Please join us in congratulating Distinguished Professor of English Elizabeth Maddock Dillon and PhD candidate William Bond for their selection as faculty fellow and graduate fellow, respectively, for the seventh annual Northeastern University Humanities Center Resident Fellowship Program. Taken from the Humanities Center website:
The Humanities Center Fellowship program brings together scholars across disciplines to pursue research, collaborate around a common theme, workshop their writing, and share their research with the Northeastern community.

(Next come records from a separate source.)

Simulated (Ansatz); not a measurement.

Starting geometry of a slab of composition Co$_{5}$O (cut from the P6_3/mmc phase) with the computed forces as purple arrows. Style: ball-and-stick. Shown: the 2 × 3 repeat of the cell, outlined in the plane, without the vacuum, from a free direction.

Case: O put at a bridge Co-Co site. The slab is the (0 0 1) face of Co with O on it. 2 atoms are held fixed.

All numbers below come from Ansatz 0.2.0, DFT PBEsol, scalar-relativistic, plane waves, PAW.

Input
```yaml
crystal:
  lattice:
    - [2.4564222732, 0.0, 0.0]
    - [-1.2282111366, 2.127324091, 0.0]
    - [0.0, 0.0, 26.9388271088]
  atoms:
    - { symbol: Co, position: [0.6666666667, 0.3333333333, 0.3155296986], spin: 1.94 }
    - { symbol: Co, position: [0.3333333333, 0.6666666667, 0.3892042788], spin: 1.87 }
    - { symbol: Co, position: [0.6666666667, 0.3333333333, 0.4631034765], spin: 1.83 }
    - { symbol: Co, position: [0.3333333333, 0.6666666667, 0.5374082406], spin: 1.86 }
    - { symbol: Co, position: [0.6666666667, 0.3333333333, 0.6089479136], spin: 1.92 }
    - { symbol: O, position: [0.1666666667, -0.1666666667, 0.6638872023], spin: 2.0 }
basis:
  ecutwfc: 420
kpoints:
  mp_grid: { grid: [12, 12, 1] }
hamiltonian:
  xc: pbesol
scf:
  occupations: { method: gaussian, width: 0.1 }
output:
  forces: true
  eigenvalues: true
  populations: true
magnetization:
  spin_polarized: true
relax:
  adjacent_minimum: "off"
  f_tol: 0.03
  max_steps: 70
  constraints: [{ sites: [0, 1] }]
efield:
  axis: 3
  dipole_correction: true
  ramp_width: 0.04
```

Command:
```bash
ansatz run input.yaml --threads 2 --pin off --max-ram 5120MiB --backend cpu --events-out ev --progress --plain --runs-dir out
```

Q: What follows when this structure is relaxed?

This year’s fellows responded to the following call on the theme of, “Disruption and Displacement“: Displacement, a term in physics that evokes material dislocation, can also refer to political, emotional, and aesthetic disruptions. Literature and art can function as disruptive cultural or political interventions. Aesthetic innovations, such as new genres, and innovations in business may purposely disrupt. Mindful of the current refugee crises, displacements caused by climate change, cultural appropriations and re-appropriations as forms of displacement, and translation as one example of a strategy that might ease the effects of displacement, our goal is to encourage cross-disciplinary conversations that deepen our understanding of disruption and displacement.
The fellowship group will be facilitated by Lori Lefkovitz, Professor of English, Ruderman Professor and Director of the Jewish Studies Program and Director of the Humanities Center.